Colors of dew

Mahima Bhattacharya
4 min readSep 21, 2018

­It was just 3 minutes for the bus to leave the depot. My eyes were impatiently scanning through the crowd. An array of negative thoughts and panic squeezed my heart, “Has he changed his house? Maybe he has finished school. Will I never see him again?” With moist eyes and a pounding heart, I kept looking out of the window and just then, I saw him making his way through the crowd to board the bus. I was in the 9th standard then. We boarded the same public bus to school.
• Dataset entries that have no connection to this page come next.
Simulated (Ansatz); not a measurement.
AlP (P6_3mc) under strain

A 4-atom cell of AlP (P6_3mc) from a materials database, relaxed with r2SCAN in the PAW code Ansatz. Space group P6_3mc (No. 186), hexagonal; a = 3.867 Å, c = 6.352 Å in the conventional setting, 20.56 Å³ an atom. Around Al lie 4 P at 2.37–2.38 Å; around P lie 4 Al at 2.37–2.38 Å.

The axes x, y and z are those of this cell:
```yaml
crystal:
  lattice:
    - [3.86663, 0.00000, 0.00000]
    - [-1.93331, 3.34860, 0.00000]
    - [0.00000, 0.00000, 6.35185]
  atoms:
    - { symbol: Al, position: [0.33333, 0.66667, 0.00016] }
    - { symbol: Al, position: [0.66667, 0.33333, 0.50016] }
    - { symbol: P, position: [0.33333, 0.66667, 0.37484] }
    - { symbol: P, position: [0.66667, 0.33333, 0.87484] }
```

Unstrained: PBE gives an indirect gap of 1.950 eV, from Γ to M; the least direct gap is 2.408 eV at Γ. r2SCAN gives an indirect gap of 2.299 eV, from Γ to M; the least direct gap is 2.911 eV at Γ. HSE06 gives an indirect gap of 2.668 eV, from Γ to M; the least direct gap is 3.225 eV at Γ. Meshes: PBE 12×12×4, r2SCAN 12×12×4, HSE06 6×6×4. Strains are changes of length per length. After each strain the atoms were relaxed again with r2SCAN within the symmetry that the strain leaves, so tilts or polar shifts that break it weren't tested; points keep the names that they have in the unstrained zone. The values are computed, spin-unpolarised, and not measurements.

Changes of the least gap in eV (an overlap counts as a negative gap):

Every day, I would take my usual place on the window side and he would stand with his group of friends in my line of vision. Often our eyes would meet only to part again within seconds. On that day, the bus was unusually crowded. With much difficulty, I had reached the door when my stop arrived but my schoolbag got stuck in the crowd. While I was trying to pull it with all my strength, I heard his voice, “Let it go. You get down first”. He pulled the bag amidst a lot of chaos and handed it over to me. Balancing his weight on the footrest, he looked at me. I looked up and saw him smiling as he said, “Take care”. Before I could utter a word, the bus sped off. I stood there for a few seconds blushing. That was the first time he spoke to me and the last time we met.

Perhaps, he had finished school or maybe, he had left the city or may be…that is our story. Do you think I have any regrets for it now? Well, I know just one truth. I know how beautifully he has colored a part of my life.

We love planning and organizing our life. We live with the constant fear of losing control of our lives. Thus, we choose the people we mingle with, the places we visit, things we want to hear or vice versa and also, we think we can make our destiny. But honestly, I do not know what is more beautiful — the destiny or the journey.

As I look back to relive some of the most memorable moments of my life so far, the memory of a particular day comes as a flashback. In the holidays after my 12th board examination, I was invited by my friend, Indira, to her Grandma’s house. Bubbly, outspoken, extroverted Indira. Although we were not very close in school, there was a bond between us. When I reached the house, she greeted me with a welcome drink. One sip and I hated it. I was aware of her group of friends watching me. I tried to hide my expression with a smile as I thought, “This must be the latest soda in market — colorless, tastes like a mixture of cough syrup and cumin. Is this what they call ‘masala soda’? Oh! Now stop freaking out like a kiddo!” As I emptied the glass in one go, all her friends cried out in unison, “Cheers!” It then struck me that it wasn’t any ‘masala soda’. When she explained to me in her highly animated style, how she had mixed soda, Vodka and cumin, I promised myself, “I will never meet this reckless girl again.” I held back my emotions to avoid a scene.

At lunch, all of us sat on her terrace in a circle and enjoyed the home-cooked delicious Bengali food. This was followed by an evening of music, poetry and an amazing exchange of freely flowing thoughts. I realized it then that never before had I come across such a carefree group of people. They created a heavenly symphony with glasses, cups and spoons. Sitting on the terrace with the golden hue of the setting Sun coloring our faces, far from the hustle of the city, I discovered a new world that day.

Do you think I kept the promise I made that morning? Well, Indira is my best friend till this day. Of course not because she introduced me to Vodka but because of her fiery nature. The more our friendship deepened the more I realized that our life is beautiful with its incompleteness and imperfection. That every good and bad experience in our life has its role to play. She seemed to me like a drop of dew. Have you ever seen a drop of dew dance on the tip of a leaf? Does it have a color? It takes the color green while it kisses the green leaves good morning. It twinkles with a golden hue when the first ray of dawn flirts with it. It doesn’t resist the colors that paint it so beautifully.

We are all tiny drops of dew that meet to form a bigger dew and then part to take some other color, some other form or to meet another dew. That is the beauty in us, the power to accept and adapt to different colors, different shapes.